The narrative is starting to change at Facebook, Inc. (NASDAQ:FB). Facebook stock has been a market darling for years now. Once FB stock got its legs under it following its 2012 initial public offering, it rose nearly 900% in less than five years. FB news always seemed positive. Facebook stock never really faced much of a correction, or even a modest decline, as it marched steadily higher.
It’s very different now. The market has turned outright cautious toward Facebook stock. The latest headlines surrounding unauthorized data use by U.K. firm Cambridge Analytica have again raised concerns about how Facebook uses, and secures, its data. Politicians are calling for hearings. Users are upset. And investors are selling, with Facebook stock down nearly 7% as of this writing, its largest one-day decline in at least two years, according to Barron’s.
There’s a case that Monday’s dip presents a buying opportunity. Investorplace.com’s Ian Bezek made that case on this site, pointing to the still-large opportunity for digital advertising growth. Nicholas Chahine pointed to a reasonable valuation and support around the current price of $172.

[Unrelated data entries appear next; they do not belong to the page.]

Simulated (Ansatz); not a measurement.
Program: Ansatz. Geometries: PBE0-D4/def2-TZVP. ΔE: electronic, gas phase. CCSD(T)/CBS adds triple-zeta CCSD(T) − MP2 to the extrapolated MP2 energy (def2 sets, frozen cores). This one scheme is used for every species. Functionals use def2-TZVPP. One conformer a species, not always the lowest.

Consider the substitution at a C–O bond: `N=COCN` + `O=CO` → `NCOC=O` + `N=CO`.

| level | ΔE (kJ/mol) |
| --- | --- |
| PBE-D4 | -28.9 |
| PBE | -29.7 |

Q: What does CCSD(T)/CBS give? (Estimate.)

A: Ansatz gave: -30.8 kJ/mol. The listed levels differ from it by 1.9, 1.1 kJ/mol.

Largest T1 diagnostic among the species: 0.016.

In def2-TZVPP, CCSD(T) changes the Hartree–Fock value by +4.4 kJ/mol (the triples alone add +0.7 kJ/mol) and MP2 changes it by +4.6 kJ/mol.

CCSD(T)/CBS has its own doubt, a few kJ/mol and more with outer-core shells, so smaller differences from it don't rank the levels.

But I’m not so sure. After recommending FB stock for some time, I’d already become increasingly cautious toward the stock. And I don’t believe that investors can shrug off this weekend’s news. Facebook is facing serious risks — and so far its responses have been far less than satisfactory.
Facebook Stock Plunges
What’s driving Monday’s decline is the news that Cambridge Analytica — a consulting firm used by the Donald Trump campaign — gathered data on more than 50 million Facebook users without permission. On Friday, Facebook announced on its own site that it was suspending the firm, as the data had been passed to Cambridge Analytica in violation of the Facebook terms of service. CA was not supposed to receive the data in the first place. According to Facebook, the firm said it had destroyed the data when asked to by Facebook — only for Facebook to receive information recently that the destruction hadn’t occurred.
For its part, Facebook repeatedly has argued that what happened is not a “data breach.” Facebook wasn’t hacked. The data was given willingly by users. The data itself was used incorrectly, and under current terms of service, the situation could not repeat. For its part, Cambridge Analytica told Reuters that it didn’t use the data in the Trump campaign. And it insisted that it had deleted the data it had received, as Facebook requested.
From a factual standpoint, then, there’s a case that this is much ado about nothing. The data didn’t impact the 2016 election. Facebook already has changed its procedures to prevent a similar occurrence in the future. There will be some short-term noise, but little, if any, impact on Facebook’s business. The scandal does contribute to the “fake news” concerns surrounding Facebook stock — but those, too, shall pass.
I’m no longer sure that’s the case, however.
The Risks to Facebook Stock
The first problem for Facebook is that this has become a political story — and facts don’t drive political narratives. Anti-Trump constituents in the U.S. will see this as another way in which social media unfairly influenced the presidential election. Those already concerned about Facebook’s ownership and usage of data have another ax to grind. Regulators on both sides of the Atlantic are calling for CEO Mark Zuckerberg to answer questions — in person.
The combination creates significant reputational risk to Facebook. User growth already is slowing in North America, in part due simply to the massive size of the existing base. The news feed changes announced earlier this year will — at least in the short term — depress time spent on the site. As I argued just last month, that puts a lot of pressure on ad load and pricing to drive revenue growth.
That pressure now intensifies. Facebook has said it’s not inclined to increase ad load (how many ads a viewer sees). Pricing increases could become more difficult. Consumer packaged goods giants Unilever N.V. (NYSE:UL) and Procter & Gamble Co (NYSE:PG) are cutting their spend, already angered by the shady practices in the digital advertising space.
Meanwhile, a report on Monday morning was overshadowed by other FB news. But it projected that Amazon.com, Inc. (NASDAQ:AMZN) would take market share from Facebook and Alphabet Inc (NASDAQ:GOOGL,NASDAQ:GOOG) this year.
Facebook can argue that Monday’s news isn’t that big of a deal. It can claim — rightly — that it wasn’t a “hack,” or a “data breach.” But that’s not the point.
A Real Problem for Facebook Stock
The point is that there is real risk to Facebook’s reputation among users — and advertisers. Users already are more cautious about their data — and this news will only feed those concerns. Advertisers face a notable lack of trust across the digital advertising space and this doesn’t help.
Those concerns continue to mount on both sides. And Facebook management, to be blunt, has done a poor job of responding to them. It’s not necessarily a big deal to the average customer whether the data came from a “breach” or a “hack” or a “third party.” What the average customer sees, and feels, is that his or her data simply isn’t safe on the platform. Facebook isn’t convincing consumers — or regulators — otherwise.
If that doesn’t improve, and soon, Facebook will see lower engagement, lower usage, and maybe even lower ad rates. At some point, that weakness will be reflected in Facebook stock.
As of this writing, Vince Martin has no positions in any securities mentioned.